Dr Faye Didymus explained: "Using daily diaries, we were able to explore sport performers' coping strategies and evaluate the effectiveness of the strategies that each swimmer employed. We found that the completed diaries contained rich and novel information, which had not yet been reported in the literature on coping in sport. The results suggest that athletes use a range of coping strategies to manage stress, which are used both in isolation and in combination. The findings on combinations of coping strategies are particularly noteworthy and provide the first insight into how different coping strategies may work together to effectively manage stressful situations in sport."
The coping strategies employed by the swimmers were grouped into ten families of coping, some of which have not previously been reported by sport performers. These families of coping include acceptance, instrumental aid, and self-comforting. The results also provide support for the use of problem solving as a helpful way to manage stress in sport.
Dr Didymus added: "In the study we found that using two or more coping strategies in combination was perceived, on average, to be less effective than using one coping strategy in isolation. This is interesting because these are the first findings to suggest that, while coping is a highly complex phenomenon, athletes may benefit from taking a simple approach to managing stress by focussing on using one effective coping strategy at a time.

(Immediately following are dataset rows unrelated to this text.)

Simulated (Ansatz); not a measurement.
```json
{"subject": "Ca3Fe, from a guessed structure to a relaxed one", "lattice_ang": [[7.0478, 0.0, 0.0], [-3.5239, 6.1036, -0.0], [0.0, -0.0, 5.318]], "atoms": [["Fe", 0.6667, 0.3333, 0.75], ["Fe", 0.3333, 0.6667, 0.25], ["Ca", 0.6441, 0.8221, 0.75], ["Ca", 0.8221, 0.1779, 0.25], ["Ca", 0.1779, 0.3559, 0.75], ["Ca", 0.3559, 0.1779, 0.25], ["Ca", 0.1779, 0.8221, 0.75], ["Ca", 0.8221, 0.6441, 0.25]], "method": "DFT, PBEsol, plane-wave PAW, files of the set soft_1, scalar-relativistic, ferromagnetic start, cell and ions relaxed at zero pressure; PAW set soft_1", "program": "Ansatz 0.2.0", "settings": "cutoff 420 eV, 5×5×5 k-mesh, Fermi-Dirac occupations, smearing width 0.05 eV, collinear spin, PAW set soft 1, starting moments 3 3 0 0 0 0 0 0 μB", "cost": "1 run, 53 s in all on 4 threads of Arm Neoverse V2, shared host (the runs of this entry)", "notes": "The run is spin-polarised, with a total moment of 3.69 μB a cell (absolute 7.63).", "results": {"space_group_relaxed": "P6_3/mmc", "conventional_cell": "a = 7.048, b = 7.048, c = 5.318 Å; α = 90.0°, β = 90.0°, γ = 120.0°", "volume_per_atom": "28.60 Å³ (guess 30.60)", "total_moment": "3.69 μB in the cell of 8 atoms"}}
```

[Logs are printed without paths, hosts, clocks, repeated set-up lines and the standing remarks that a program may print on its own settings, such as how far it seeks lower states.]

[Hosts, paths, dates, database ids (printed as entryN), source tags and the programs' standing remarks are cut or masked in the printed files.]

The study also explored the associations between appraisals and coping, which highlights the links between athletes' thoughts about a stressor and the coping strategy(ies) they employ. This provides further insight into the appraisal process, which Dr Didymus describes as being "at the heart of psychological stress."
"The results suggest that coping is a complex process that is influenced by individuals' differences. If athletes understand the most effective coping strategy for them in different situations, we will make progress towards effective coping, optimal performance, and, ultimately, improved athlete health and well-being."